There are many advantages to box squatting. One of the most important is recuperation. You can train more often on a box than you can doing regular squats. The NBA's Utah Jazz do box squats for the same reason - recuperation.
The second reason is equally important. It is generally accepted that you should keep your shins perpendicular to the floor when squatting. With box squatting, you can go past this point (that is, an imaginary line drawn from your ankle to your knee will point toward your body), which places all the stress on the major squatting muscles- hips, glutes, lower back, and hamstrings. This is a tremendous advantage.
Thirdly, you don't have to ask anyone if you were parallel. Once you establish a below parallel height, all of your squats will be just that -below parallel. I have seen it over and over. As the weights get heavier, the squats get higher. This can't happen with box squats. If our clients hips are weak, we use a below parallel box with a wide stance. If they need low back power, we use a close stance, below parallel. If their quads are weak, we work them on a parallel box. If they have a sticking point about 2 inches above parallel, as is common, then work on a box that is 2 inches above parallel. Our advanced squatters use all below parallel boxes. This builds so much power out of the hole that there will be no sticking points.
Now, how do you do a box squat? They are performed just like regular squats. First, push the glutes rearward as far as possible. With a tight back arch to descend to the box. Push your knees apart to maximally activate the hips. When sitting on the box, the shins should be straight up and down or even past perpendicular. This places all the work on the hamstrings, glutes, hips, and low back. These are the precise muscle groups that do a very large percent of the squat. After sitting completely on the box, some glute and hip muscles are relaxed somewhat. Then forcefully flex the abs, hips, and glutes and jump off the box. To ascend correctly, push the traps into the bar first. This will flex the back muscles, then the hips and glutes, and finally the legs. If you push with the legs first, you will be in a good morning position because the glutes will raise first, causing you to bend over. Always push the feet out to the sides, not directly down.
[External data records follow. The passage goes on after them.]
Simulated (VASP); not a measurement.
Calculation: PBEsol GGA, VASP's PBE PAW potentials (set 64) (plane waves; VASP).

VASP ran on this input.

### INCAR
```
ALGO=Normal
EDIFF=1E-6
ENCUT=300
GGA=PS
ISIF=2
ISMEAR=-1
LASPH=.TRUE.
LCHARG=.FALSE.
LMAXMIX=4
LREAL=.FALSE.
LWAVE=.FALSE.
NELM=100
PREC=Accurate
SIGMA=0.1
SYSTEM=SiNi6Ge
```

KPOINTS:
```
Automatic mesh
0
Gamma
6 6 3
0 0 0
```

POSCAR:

What about the development of power? Power is defined as work done divided by the time used to do the work. When you do a regular squat, you must do three things. The first is the eccentric phase, where muscles lengthen. When the eccentric phase stops, a static phase begins, where the muscles are not lengthening or shortening, but muscle energy is decreasing. Then to raise concentrically, you must start a load while the muscles are held statically, even to a brief extent. After all, power can be produced only so long. In a regular squat, you must produce power during all three phases, but a box squat breaks up the eccentric and concentric phases because some of the muscles are relaxing while others are held statically by movement in the hip joints. Here is where force can be redirected very strongly. Because a heavy squat uses a large amount of energy, it makes sense to break the work into separate parts. While box squatting is not plyometrics, it builds tremendous reversal strength.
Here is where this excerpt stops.